Why we need to update how we teach Latin

Amo, amas, amat, amamus, amatis, amant. If you journeyed back about 70 years to a beginners Latin class , you would likely hear something akin to this being chanted. It’s part of what is known as rote-learning, a memorisation technique based on repeating words aloud – while effective, it has come to be associated among learners with boredom and disconnection with the language. In fact, if you visited an average Latin beginners  class today, you would hear the same thing – relics of teaching based on a bygone era.

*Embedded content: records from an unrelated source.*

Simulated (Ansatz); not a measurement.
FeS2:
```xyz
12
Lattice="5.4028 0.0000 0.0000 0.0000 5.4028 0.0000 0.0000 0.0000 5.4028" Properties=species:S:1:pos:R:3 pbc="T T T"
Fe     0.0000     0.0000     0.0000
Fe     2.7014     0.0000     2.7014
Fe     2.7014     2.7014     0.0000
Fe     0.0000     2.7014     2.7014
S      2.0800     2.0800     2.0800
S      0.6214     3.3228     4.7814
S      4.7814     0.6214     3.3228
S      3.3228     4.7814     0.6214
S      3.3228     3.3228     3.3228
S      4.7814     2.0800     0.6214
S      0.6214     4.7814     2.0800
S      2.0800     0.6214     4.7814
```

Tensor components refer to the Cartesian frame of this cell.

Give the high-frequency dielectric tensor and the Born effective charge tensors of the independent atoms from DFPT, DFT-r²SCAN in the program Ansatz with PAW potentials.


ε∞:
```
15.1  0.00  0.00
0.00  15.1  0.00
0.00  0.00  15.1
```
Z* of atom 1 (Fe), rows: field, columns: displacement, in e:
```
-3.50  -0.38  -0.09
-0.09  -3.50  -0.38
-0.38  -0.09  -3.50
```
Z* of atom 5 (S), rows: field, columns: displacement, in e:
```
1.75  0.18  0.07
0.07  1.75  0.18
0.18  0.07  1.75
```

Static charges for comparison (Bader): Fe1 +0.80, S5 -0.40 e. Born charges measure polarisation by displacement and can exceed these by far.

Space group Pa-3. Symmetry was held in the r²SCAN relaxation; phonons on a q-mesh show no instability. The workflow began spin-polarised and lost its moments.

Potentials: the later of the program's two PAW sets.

The study of ancient languages has long been associated with elitism. It was, for a long time, only available to upper-class boys, who would have studied it well into their university years – at Oxford, Greek was required for entrance until 1920, and Latin until 1960; exams were conducted orally in these languages until around 1820, when written examinations began to be offered, which would again require comprehensive language knowledge. Although the field of Classics has taken steps to become more inclusive in recent years, Latin is still only taught in 2.7% of state schools. So what could encourage uptake of Latin in UK state schools? 

‘Living Latin’

The traditional method of teaching  Latin – which often involves rigorous grammar exercises, translation, and the aforementioned rote-learning – is still missing something key: speaking. Stephen Hunt of Cambridge University claims that, though Latin is not a living language, ‘the human brain is hardwired for sound, it learns by speaking, listening and using language’, and, according to his new book, Teaching Latin, more and more teachers are turning to these methods of teaching modern languages for Latin, with greater rates of efficacy. Since 2019, Jesus College in Oxford has pioneered the use of this method, known as Active or Living Latin, which, according to their website, has proven ‘popular and academically productive’.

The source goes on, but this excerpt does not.